Dunlap: Chryst Must End 'Same Old Pitt' Routine
Paul Chryst must find a way to start winning some football games.
Now firmly entrenched in his third season as head coach at Pitt, and firmly entrenched as a .500 football coach, Chryst and his Panthers have a date with Duke on Saturday at Heinz Field.
This is a Duke team that is 6-1 overall.
This is a Duke team that is 2-1 in the Atlantic Coast Conference.
This is a Duke team that is ranked No. 24 overall.
This is a Duke program that --- gasp! --- the University of Pittsburgh's football program is looking up at.
Who would have thought that would ever happen?
But it has.
That's the reality, that's where Pitt is; as much for what Duke has done right as for what Pitt has done wrong, but it is still a striking reality that Pitt is looking up at Duke.
And maybe way up.
Chryst, however, was the man hired in December of 2011 with high aspirations after King Phony (Todd Graham) bolted for the desert quicker than you can say "speed, speed, speed and high octane."
Since then, Chryst has guided Pitt to a 17-17 record with some nice wins, a bowl victory against a Mid-American Conference school, but also losses against Youngstown State, Navy and Akron. We won't even speak much of the fumblefest that happened this past week against Georgia Tech that led to 56 yielded points.
Chryst's isn't the best of resumes as a head coach; not the worst, either.
It is also something that, to be sincere, I expected to be better by this point in his Pitt tenure.
What it bears out, however, is a continuation in an overall middling of what Pitt football has come to be --- with an exception or two --- since 1982.
Same Old Pitt. Plus ça change, plus c'est la même chose.
And with Duke, North Carolina, Syracuse and Miami remaining on the schedule, Pitt would fare very well --- perhaps it's even a bit ambitious to say --- winning three of the final four.
That would put the Panthers at 7-5.
Is that what Paul Chryst was supposed to do in his first three seasons?
Go 6-7, followed by a 7-6 mark and then a (bit of a reach even) 7-5 plus whatever the bowl season merits?
I don't know how that sits with you, but I expected a touch more by now, I expected Tyler Boyd to be flashing brilliance all over the football field this season, the offensive line to be manhandling people on each snap and James Conner to be tilling through defenses and it equate to more wins.
Whatever the case, whatever the cause, it all traces back to this: Paul Chryst must find a way to start winning more football games or --- sadly but justly --- his program will continue to be saddled with the Same Old Pitt moniker.
It hasn't helped Chryst's cause that starting quarterback Chad Voytik, in my estimation, would be better suited playing in Conference USA, the Mid-American or American Athletic Conferences than taking snaps in the ACC.

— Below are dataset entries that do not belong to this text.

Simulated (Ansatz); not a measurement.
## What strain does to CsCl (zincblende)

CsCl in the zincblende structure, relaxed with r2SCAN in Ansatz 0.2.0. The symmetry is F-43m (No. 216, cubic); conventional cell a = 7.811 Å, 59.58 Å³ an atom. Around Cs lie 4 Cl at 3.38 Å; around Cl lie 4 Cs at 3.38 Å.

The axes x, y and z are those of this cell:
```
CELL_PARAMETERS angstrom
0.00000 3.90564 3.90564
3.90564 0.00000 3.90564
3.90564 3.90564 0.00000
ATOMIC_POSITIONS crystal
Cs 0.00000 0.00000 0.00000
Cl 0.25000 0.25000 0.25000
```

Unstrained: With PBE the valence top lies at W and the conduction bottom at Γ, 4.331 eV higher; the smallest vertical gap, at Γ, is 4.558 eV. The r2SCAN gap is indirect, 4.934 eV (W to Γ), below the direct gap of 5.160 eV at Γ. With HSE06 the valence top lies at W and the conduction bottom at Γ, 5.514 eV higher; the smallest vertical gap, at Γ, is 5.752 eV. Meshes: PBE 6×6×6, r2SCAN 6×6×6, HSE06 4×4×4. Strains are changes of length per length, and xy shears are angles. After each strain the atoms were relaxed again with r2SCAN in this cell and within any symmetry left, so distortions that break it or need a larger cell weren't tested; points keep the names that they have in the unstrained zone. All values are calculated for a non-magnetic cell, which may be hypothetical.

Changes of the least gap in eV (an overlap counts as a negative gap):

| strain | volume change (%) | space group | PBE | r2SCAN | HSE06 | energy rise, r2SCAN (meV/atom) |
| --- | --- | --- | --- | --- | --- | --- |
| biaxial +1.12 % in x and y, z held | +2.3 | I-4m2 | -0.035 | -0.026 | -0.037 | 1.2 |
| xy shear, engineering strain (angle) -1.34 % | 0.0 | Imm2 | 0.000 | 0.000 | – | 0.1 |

To be blunt, from this vantage it appears more than a fair inquiry as to if Voytik --- a redshirt sophomore --- will ever possess the overall talent or throw-making abilities it takes to command a game from week-to-week in one of this country's power conferences.
Voytik might grow into that; my guess is that he is what he is and he won't.
This invariably falls back to Chryst to hit the recruiting trail hard and find a quarterback who can win in the ACC. Chryst has a commitment from Alex Hornibrook, a quarterback from the eastern portion of Pennsylvania, and must hope he --- or another recruit --- can come in and eventually succeed.
Everything traces back to the starting point: Paul Chryst must find a way to start winning more football games or Same Old Pitt remains Same Old Pitt.
It is far too early to begin talking about the job status of Paul Chryst; way too early for such silly dialogue. He's the coach and he's solidified his status as such for at least another two seasons or so.
That said though, it isn't too soon to wonder if Chryst is a man who has the program headed in the right direction or one who has it mired in a continual general stagnation without any indication he will extract it from such slumber.
Right now, to many, they are Same Old Pitt --- and that's just the plain truth.